'Fly-Eyes' Serves as Anti-Fogging Material for Glass

Researchers at the University of Wollongong's Institute for Superconducting and Electronic Materials worked with researchers from China to create a new anti-fogging material designed after the eye of a green beetle fly.

The fly is capable of clearly seeing in moist environments without its eyes fogging up, according to Discovery News. Fogging takes place as a result of moisture drops bigger than 190 nanometers in diameter forming on surfaces. This process leads to light being scattered and the surface becoming harder to see through.

The researchers, led by Prof. Shi Xue Dou, discovered that condensation did not take place on the fly's eyes when it was in a humid environment with drops measuring less than 10 micrometers. Condensation only occurred on its body, ABC Science reported.

They looked further to find that its eyes were made up of thousands of repeating hexagonal units. Each unit had a diameter of 20 micrometers. These units were covered with many near-hexagonal protuberances that looked like bubbles and had diameters of close to 100 nanometers.

"We suspect that these well-ordered, close packed, hierarchical hexagonal structures are one of the origins of the superior superhydrophobicity and anti-fogging properties of the green bottle fly eyes," the researchers wrote.

The team put together tiny hexagonal structures with zinc particles to imitate the insect's eye, Discovery News reported. They then tested the material and found that, just like eyes of the fly, it was superhydrophobic. They said the material cannot get wet from water, which makes it possible to use the material for anti-fogging, self-cleaning, anti-freezing and anti-corrosive.
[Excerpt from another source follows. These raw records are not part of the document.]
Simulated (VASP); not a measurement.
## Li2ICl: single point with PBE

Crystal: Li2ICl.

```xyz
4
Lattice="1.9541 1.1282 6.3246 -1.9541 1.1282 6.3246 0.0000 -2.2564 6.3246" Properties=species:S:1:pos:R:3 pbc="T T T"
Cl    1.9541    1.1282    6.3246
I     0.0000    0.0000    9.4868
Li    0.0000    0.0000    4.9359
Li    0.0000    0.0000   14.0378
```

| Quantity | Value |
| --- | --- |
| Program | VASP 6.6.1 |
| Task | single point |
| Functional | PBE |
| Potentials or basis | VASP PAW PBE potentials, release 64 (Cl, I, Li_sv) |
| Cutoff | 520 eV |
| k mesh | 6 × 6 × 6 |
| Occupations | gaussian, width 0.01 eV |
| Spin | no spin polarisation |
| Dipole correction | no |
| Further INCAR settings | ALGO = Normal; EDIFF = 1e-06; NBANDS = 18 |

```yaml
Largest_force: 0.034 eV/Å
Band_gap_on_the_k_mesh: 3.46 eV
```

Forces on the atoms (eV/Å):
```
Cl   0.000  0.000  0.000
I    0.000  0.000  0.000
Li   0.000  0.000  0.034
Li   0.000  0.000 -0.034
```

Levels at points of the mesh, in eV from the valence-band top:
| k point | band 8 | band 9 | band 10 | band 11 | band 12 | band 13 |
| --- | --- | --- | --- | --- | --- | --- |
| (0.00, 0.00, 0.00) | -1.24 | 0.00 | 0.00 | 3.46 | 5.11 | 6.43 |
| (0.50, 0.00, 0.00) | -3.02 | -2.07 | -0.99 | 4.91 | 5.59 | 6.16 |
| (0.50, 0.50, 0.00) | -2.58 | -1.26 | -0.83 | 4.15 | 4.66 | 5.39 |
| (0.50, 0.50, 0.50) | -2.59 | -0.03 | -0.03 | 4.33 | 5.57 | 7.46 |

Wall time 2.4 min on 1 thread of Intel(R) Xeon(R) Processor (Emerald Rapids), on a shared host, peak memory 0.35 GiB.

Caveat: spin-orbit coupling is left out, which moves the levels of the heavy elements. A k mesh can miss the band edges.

"This amazing superhydrophobic anti-fogging property is especially important in developing anti-freezing-fog materials for applications in some extreme and hazardous environments," the team wrote.

Analysts said the material could also be used as a transparent coating on car, building and airplane windows, ABC Science reported. They added that their chemical synthesis is more suitable for mass production than the system used to create older, bio-inspired, anti-fogging nanostructures.

The research was published in the journal Small.